Someone else posted about PDX02 going down entirely[0], so sounds like this is the root cause, especially with the latest status update.
> Cloudflare is assessing a loss of power impacting data centres while simultaneously failing over services.
> [0]: Looks like they lost utility, switched to generator, and then generator failed (not clear on scope of Gen failure yet). Some utility power is back, so recovery is in progress for some portion of the site.
[0]: https://puck.nether.net/pipermail/outages/2023-November/0149...
When I worked there (3+ years ago), if PDX were out then "the brain" was out... things like DDoS protection was already being done within each PoP (so that will be just fine, even for L3 and L7 floods, even for new and novel attacks), but nearly everything else was done with the compute in PDX and then shipped to each PoP as configuration data.
The lifecycle is: PoPs generate/gather data > send to PDX > compute in PDX > ship updates / data to PoPs.
If you take out PDX, then as so much runs on fresh data, it starts getting stale.
I doubt everything has changed since then, so this is unlikely just "API down" and more likely that a lot of things are now in a degraded state as they're running on stale information (no update from PDX)... this includes things like load balancing, the tiered caching (Argo Smart Routing), Warp / Zero Trust, etc.
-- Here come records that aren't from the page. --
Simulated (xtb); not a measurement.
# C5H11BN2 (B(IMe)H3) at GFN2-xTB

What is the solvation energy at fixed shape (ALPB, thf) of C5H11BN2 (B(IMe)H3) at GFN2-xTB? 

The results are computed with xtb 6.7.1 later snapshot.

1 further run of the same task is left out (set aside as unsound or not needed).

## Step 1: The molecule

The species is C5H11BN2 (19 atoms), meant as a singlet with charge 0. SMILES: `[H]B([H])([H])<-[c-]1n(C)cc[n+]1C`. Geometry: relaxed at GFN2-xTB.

Even if it were only "API down", then bear in mind that a lot of automation customers have will block attacks by calling the API... "API down" is a hell of a window of opportunity for attackers.
Note that just before I'd left they'd been investing in standing up AMS (I think) but had never successfully tested a significant failover, and the majority of services that needed fresh state did not know how to do this.
PS: :scream: most of the observability was also based in PDX, so hugs to all the teams and SREs currently running blind.